Andrew Stockdale met Chris Ross at a party at his house through a mutual friend early in the new millenium. Upon Stockdale's observation of Chris' synth collection and general home studio set up the two got together a week later for a jam. The music created was as far from what one might call "rock'n'roll" as you would expect - more a French disco jam with various people jamming in and out on instruments over a sampled beat. Not much happened for the next few months except for the original creation of the track Woman.
The jamming went on and on for months on end. There was no vision in sight, it was more or less a mantra of sounds where those involved would search for the unknown. No song structure, no songs and no singer. The incubus of the first Wolfmother record lay dormant for almost a year until Stockdale put together a 5 track demo with Ross' colleague, Myles Heskett playing drums on one of the tracks.
Shortly afterwards Stockdale rounded up Heskett and Ross to be the band for a debut performance of the demo at The Hopetoun. The gig went off, it was the first venue where they had had played "Woman" live and encouraged by the reception the three decided to give it another shot and do another gig. In preparation for their next performance they decided to make a new demo and write a few songs together. This demo ended up becoming the E.P. featuring Woman, Dimension and White Unicorn.

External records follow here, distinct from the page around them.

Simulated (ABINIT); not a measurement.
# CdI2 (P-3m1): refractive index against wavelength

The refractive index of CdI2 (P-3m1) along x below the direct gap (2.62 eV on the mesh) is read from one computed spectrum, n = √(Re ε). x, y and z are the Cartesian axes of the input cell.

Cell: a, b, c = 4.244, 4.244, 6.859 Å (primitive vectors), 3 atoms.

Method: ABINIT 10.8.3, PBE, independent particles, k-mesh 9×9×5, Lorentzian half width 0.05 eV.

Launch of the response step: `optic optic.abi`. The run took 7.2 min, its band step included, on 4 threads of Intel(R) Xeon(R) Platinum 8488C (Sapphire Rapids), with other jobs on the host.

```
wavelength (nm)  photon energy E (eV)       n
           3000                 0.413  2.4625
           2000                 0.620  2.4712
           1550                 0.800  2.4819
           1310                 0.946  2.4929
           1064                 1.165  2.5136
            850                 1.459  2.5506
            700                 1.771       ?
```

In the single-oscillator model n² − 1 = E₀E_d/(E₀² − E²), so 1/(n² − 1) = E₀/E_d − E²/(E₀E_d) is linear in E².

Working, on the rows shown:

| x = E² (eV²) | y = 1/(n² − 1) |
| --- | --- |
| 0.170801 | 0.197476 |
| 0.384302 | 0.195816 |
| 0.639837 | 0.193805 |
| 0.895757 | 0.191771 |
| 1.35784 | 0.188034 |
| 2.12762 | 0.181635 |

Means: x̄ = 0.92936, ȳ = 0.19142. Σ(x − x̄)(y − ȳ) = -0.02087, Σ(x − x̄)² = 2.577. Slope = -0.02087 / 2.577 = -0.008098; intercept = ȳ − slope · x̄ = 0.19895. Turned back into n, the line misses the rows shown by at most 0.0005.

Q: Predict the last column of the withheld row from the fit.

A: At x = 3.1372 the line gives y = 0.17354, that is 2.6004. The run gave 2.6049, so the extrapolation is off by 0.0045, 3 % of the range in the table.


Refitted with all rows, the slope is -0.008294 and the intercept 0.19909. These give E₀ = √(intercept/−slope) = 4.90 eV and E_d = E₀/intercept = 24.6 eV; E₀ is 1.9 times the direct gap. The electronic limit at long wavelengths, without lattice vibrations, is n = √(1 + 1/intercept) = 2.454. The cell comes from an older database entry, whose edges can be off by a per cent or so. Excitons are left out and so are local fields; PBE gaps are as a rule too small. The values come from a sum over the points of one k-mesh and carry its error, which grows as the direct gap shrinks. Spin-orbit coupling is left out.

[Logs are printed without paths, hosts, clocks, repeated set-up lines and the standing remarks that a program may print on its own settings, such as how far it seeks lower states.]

The next gig was at Vic On The Park as a support slot. Upon arrival at the venue the then band of Stockdale, Ross and Heskett had no name. At the last minute Ross suggested the moniker Wolfmother from an Tom Robbins novel called Skinny Legs and All he had been reading and both Heskett and Stockdale reluctantly accepted the title. As history would have it the name stuck and the band became Wolfmother.
Four years of touring playing hundreds of concerts around the world ensued along with their major label self-titled debut selling at multiple platinum volumes and garnering awards along the way - and there WM Mark I thundered to a untimely full-stop as the creative tension within the band spilled over into the private domains of its founders.
With the best of Buddhist intentions Ross and Heskett moved on in 2009 to let Stockdale, in the public mind the embodiment of the band, continue the Wolfmother tradition and form WM Mark II. Back now in Brisbane a connection is made with Dave Atkins from The Resin Dogs who agrees to plays drums on a few new demos. Atkins recommends a young musician from the Gold Coast, Ian Peres. According to Stockdale - "this kid walks into my studio and pretty much plays every Wolfmother song to the tee!" The final piece of the puzzle is provided by guitarist Aidan Nemeth, who convinces Stockdale to make the new incarnation a four-piece.
Cosmic Egg is then made in L.A. at Sunset Boulevard Studio with Producer Alan Moulder of My Bloody Valentine, The Smashing Pumpkins, Ride and Nine Inch Nails fame. The songs that comprise the record come together from different times and places, geographically and mentally - according to Stockdale at the time "some of the songs were written rather spontaneously during the last 2 weeks of tracking, some have been floating around in one form or another for 2 years."
Fittingly the title for their sophomore effort relates to the age-old black hole theory of optimism, where the implosion of a star doesn't instigate a disappearance or destruction, rather a new beginning of a new universe. Cosmic Egg kicks off with the wide-open road riffing of California Queen and takes the listener on a sonic ride from the thumping groove of Fields to the heaving sludge of 10,000 Feet and back via the Rhodes-led lament of Far Away.
Worldwide the new Wolfmother was the biggest selling Australian band of 2010. They play all the great festivals in North America and Europe and support AC/DC on the biggest selling tour of Australian history. The stress of extensive touring and time away from family gets the better of Atkins who leaves on amicable terms. Will Rockwell-Scott from The Mooney Suzuki takes his place behind the drum kit.
The third album is now being recorded. Sessions are taking place in the Wolfmother home studio with production duties in the hand of Stockdale who is looking to put the personality and creativity of the group all over the record by embracing a garage rock aesthetic.
Could it be a massive commercial risk? There is certainly no sense of that. The way Stockdale sees it, returning to the roots while trusting the symbiotic-like dynamics of the band just feels the right way to honour the true nature of the Wolfmother sound.